Crédit : Agence spatiale canadienne

Herschel was a large satellite of the European Space Agency, with a 3.5-meter diameter radiotelescope for submillimeter waves. It was launched in 2009 and stopped working in 2013, when the liquid helium it contained was exhausted. With its high sensitivity, it could measure the amount of heavy water HDO issued by several comets, especially the comet 103P/Hartley 2, visited in 2010 by the U.S. probe EPOXI. It was thus possible to measure the ratio D/H between the abundance of deuterium, the heavy isotope of hydrogen and hydrogen itself.

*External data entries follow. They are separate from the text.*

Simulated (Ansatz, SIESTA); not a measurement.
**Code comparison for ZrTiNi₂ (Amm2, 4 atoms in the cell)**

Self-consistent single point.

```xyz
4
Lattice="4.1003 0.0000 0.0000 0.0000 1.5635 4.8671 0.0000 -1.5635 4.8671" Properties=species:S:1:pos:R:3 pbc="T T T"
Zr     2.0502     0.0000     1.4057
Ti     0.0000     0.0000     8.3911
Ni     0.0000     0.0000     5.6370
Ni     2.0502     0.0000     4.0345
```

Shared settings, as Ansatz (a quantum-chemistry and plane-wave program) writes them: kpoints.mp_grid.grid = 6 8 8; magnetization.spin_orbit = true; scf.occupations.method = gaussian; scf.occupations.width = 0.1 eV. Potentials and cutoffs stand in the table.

The value of this ratio is related to the origin of water on Earth. The Earth passed through a phase where it was so hot that the water was completely evaporated, thus the water that is currently present had to be brought by comets or asteroids. The D/H ratios measured in different comets where this was possible comprised the terrestrial ratio (for Hartley 2) and twice this ratio, or even three times in the case of the comet “Chury” explored by Rosetta. Moreover, one could measure the D/H ratio in the water that is included in several asteroids and find that it is equal to the Earth’s. Are asteroids dominant in the supply of this precious liquid? This is all the more possible because Herschel has detected water vapor emitted by the biggest asteroid, Ceres, showing also that the boundary between asteroids and comets is not very clear. But the statistics are still low, and it is not yet possible to give a definitive answer to the question of the origin of Earth’s water.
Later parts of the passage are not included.